Datasets for Machine Learning

August 15th 2016 by Tine

An important step in machine learning is creating or finding suitable data for training and testing an algorithm. Working with a good data set will help you to avoid or notice errors in your algorithm and improve the results of your application. As creating your own dataset is a very time consuming task in most cases, in this article I will present you with some useful sets for text classification and image classification problems.

Text classification

Image classification

Text classification

In the following sections you will find datasets that can be used for common text classification tasks such as the detection of spam messages, sentiment analysis and the classification by the subject of a document.

• Spam - Non Spam

The task of spam filtering is very common in text classification. Therefore, a lot of datasets can be found for this purpose.

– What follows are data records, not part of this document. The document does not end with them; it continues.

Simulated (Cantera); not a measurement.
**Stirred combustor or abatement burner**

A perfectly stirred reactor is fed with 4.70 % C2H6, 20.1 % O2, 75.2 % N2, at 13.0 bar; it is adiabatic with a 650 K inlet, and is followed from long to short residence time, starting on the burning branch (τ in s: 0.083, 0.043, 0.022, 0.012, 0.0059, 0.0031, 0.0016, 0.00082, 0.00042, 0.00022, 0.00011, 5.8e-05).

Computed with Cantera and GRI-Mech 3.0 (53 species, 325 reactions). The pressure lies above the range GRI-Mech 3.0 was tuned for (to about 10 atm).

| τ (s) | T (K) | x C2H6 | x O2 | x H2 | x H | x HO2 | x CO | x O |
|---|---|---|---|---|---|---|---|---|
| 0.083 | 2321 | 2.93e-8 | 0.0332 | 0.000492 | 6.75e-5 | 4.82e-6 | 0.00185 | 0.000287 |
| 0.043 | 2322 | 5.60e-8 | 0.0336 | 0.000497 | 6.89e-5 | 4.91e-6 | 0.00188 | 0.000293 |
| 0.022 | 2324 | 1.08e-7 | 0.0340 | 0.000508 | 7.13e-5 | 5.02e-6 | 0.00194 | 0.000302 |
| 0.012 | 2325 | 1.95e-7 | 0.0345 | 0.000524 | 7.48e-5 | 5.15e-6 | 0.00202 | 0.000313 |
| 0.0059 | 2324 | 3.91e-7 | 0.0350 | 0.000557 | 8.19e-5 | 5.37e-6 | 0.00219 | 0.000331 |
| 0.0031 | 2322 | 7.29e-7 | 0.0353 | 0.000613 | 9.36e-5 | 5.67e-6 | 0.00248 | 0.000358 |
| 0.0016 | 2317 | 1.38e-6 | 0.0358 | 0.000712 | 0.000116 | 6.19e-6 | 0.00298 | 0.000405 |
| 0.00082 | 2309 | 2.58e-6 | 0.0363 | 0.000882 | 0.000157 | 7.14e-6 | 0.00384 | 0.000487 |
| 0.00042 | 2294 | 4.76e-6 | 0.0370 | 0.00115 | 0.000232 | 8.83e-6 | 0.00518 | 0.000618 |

SMS Spam Corpus The SMS Spam Corpus consists of text messages belonging to one of two classes. Each element is either labeled as spam or ham. The set can be downloaded as big (1002 ham, 322 spam) or small (1002 spam, 82 spam) version.

Enron Dataset If you want to have a look at spam filtering in emails instead, you might be interested in the Enron dataset, which provides a collection of thousands of mails, classified as spam or ham. It can be downloaded in a raw or preprocessed version.

Other datasets for spam classification in mails that might be interesting for you are SpamAssassin public mail corpus, TREC Public Spam Corpus or the Spambase Data Set.

• Sentiment Analysis

Another task that can be solved by Machine Learning is sentiment analysis of texts. An example for this task would be finding out if a text states a positive or negative opinion about a certain subject.

Twitter Sentiment Analysis Training Corpus In case you’re interested in tweet sentiment classification, the Twitter Sentiment Analysis Training Corpus might be the dataset you’re looking for. It consists of more then 1 million tweets in a .csv file. Each element is labeled as either positive (1) or negative (0).

Movie Review Data More complex texts can be found in the Movie Review Data, which provides a collection of 1,000 positive and 1,000 negative movie comments. The comments are available as unprocessed .html files and as processed texts. Part of this dataset is also a collection of sentences labeled as subjective or objective.

A list of more useful datasets for sentiment classification was put together in this blog post by Kavita Ganesan.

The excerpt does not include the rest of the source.